Crimson live, picture likely from 1973 after Jamie Muir left the band – from left, David Cross, John Whetton, Bill Bruford and Robert Fripp
Larks’ Tongue In Aspic’s opening drama captures all you need to know. The album starts at the volume of a whisper while Gamelan-inspired percussion slowly builds. Fripps’ acerbic guitar enters with a jagged and dissonant riff, which then spills into one of the loudest guitar hooks ever commited to record. “Larks’ Tongue In Aspic, Part I” is a study in wild extremes that will either have you enraptured or rushing for the “off” button. It’s rock, but stripped of sentimentality and taken to jarring (and influential) extremes.
The quiet and contemplative ballad, “Book of Saturday” is another shock, drenched in melancholy that is distinctive and unexpected after the extreme noise of the opening track. And John Whetton has one of the saddest voices, which beautifully intertwines with David Cross’ violin and Fripp’s melodic guitar.
Speaking of beauty, next is the album’s stunning ballad, “Exiles.” The lyrics evoke the melancholy of travel – “Spring, and the air’s turning mild / City lights and the glimpse of a child.” Mellotron, acoustic guitar and violin-led harmonies flow like a tapestry of emotion sprawled across the lyrics’ pastoral scenes, bursting out in wistful explosions of melody and simmering into arresting quiet.
The next track couldn’t be any more different. “Easy Money” is the most straightforward rock song on this album, but that’s not to downplay it. Verses espousing effigial structures to avarice – “We could take the money home / Sit around the family throne / For two weeks we could appease the Almighty,” and sound effects – the hissing of a snake, the crinkling of a cash wad, and a disembodied zipper – craft a black-comedy tone, making light of the absurdity of its setting and characters. King Crimson in this iteration were masters of tongue-in-cheek satire; “The Great Deceiver” off their next album, 1974’s Starless and Bible Black, pokes holes at the commercialization of religion in the Catholic Church – “Cigarettes, ice cream / Figurines of the Virgin Mary.” “Easy Money” is classic rock with none of it’s swagger. Moreso than any other track on this album, it embodies dissonance and deconstruction, the polish and swagger of rock n’ roll ripped away and only retaining the structural viscera of its original form.

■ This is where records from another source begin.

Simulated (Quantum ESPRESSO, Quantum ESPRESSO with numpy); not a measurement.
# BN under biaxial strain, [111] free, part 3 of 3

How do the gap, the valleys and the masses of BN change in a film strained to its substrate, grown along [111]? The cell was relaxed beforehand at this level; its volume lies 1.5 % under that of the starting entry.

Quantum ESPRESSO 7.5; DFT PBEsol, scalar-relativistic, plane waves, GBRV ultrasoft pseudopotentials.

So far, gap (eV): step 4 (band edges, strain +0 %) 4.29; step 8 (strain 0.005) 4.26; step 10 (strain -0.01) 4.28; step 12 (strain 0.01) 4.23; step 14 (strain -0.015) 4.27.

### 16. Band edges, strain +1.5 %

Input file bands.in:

Crimson from 1974 Atlantic Records promotional material (from 1973 after Jamie Muir left) – Fripp, ever the unobtrusive bandleader, always seems to be hanging out in the background!
Every King Crimson track has the “instrumental” track, a flex of Robert Fripp’s auterial power, conveying the band’s use of dynamics and evident jazz influences. Larks’ uses the “The Talking Drum” as a carefully calibrated transition to create tension. The track begins with the distorted cries of horns and slowly builds into the frenetic percussion rhythm created by a talking drum, a double-sided West African drum that is said to sound like a person speaking – the track ramps up into a breakbeat race, flying over Jamie Cross’ wailing violin and the moaning of distorted electric guitar into an abrupt ending of literal screaming strings . . .
. . . with no gap to take a breath, we slam into the album closer and bookend to its first part, “Larks Tongues in Aspic, Pt. 2.” Really, the only way to define this track is epic. Fripp’s guitar sound has a radiant energy, the drums provide frenetic texture, and the violin screeches over the entirety, oscillating between the impending siren of an ambulance, and a Greek chorus imploring the band members to not play so immaculately, lest they be cursed with the Sisyphean task of making material as good. And is it not immaculate? A handful of the defining moments of progressive music come from this track alone, including a completely diabolical guitar riff that bisects the song into two wholes, progressive metal followed by complete insanity. If Part 1 was the album’s thesis statement – “We’re King Crimson and we’re going to make some really weird music” – Part 2 is the grandiose conclusion, drawing together every significant element from the rest of the project into a complete statement. It is a perfect album closer – the catharsis of six tracks of discipline uncuffed and bounding into a chaotic coda.
There are so many other worthy albums and distinct eras to discuss in King Crimson’s lineup – the dark masterpiece Red, the New Age-inspired, Talking Heads-adjacent Discipline, or the postmodernist capstone to their career The Power to Believe, stuck somewhere between meaningful critique of society and unashamed thrash metal. I haven’t even mentioned 1971’s Islands, my personal favorite album from Crimson, a cosmic jazz masterpiece weaving ethereal soundscapes and hard-hitting instrumentation into a conceptual tale reminiscent of Homer’s Odyssey. Even still, Larks’ Tongues in Aspic is the album that best embodies the caustic examination and destruction of popular rock music that is central to this band, and also something new on top of the remains of pop-rock – the virtuoistic creation of some really, really weird music.
Felt portrait of King Crimson by Wasawasawa
Bonus listening/viewing:
There seem to be few video documents of King Crimson from their classic 60’s and 70’s lineups, but one exception are two tracks from Larks’ Tongue recorded for German TV at the Beat Club in Bremen on October 17th, 1972. These recordings are really special because the Crimson experience is really visual, especially in this lineup with Jamie Muir’s wild (and mesmerizing) percussion antics. Two videos exist: and appropriately intense “Larks’ Tongue in Aspic, Part 1” and a really beautiful “Exiles.”
Yes, that’s my LP copy of Larks’ Tounge In Aspic!